It costs to separate the H2 any way you do it. Electricity is one of the cheapest and easiest ways. Same way as rhe fake panic over charging EVs, at night when peak use is down. And behind dams where the water already is. Or with wind that also blows at night,, tidal and geothermal and solar on sunny days.

Only a couple years ago green electrical production also was 'too expensive', it sure isn't now. We use what we have, we solve the problems that come up. We don't bow to vested interests to influence what must be done.
Just think, a fuel cell that delivers tha power in your car eliminates any range anxiety about going CO2 free, But it then will face the ire of battery companies too.

Take the water. Electrolyse the water. release the oxygen into the air. Burn the hydrogen ebacki as water vapor, it rains back down, fills the dam to start it again. Perfect renewable and sustainable  cycle.

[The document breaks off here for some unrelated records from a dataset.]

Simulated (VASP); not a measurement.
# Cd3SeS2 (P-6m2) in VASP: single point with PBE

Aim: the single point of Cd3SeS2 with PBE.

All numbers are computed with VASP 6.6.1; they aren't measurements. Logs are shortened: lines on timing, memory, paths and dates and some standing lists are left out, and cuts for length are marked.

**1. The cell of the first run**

A recent UVIC study found that BC would have to at least double its generating capacity to go all electric by 2055

https://www.cbc.ca/news/canada/british-columbia/b-c-electricity-requirements-for-ground-transportation-2055-1.5341996

 

Quote

Crawford said hydrogen-powered vehicles weren't considered in the study, as the model used was already complicated enough, but hydrogen fuel would actually require more electricity for the electrolysis, when compared to energy stored in batteries.

 

. How many millions of hectares of terrain are you going to cover with wind and solar farms. BC has also been a net importer of power for most of the last decade. The only two rivers left to dam are the country's largest salmon producing rivers.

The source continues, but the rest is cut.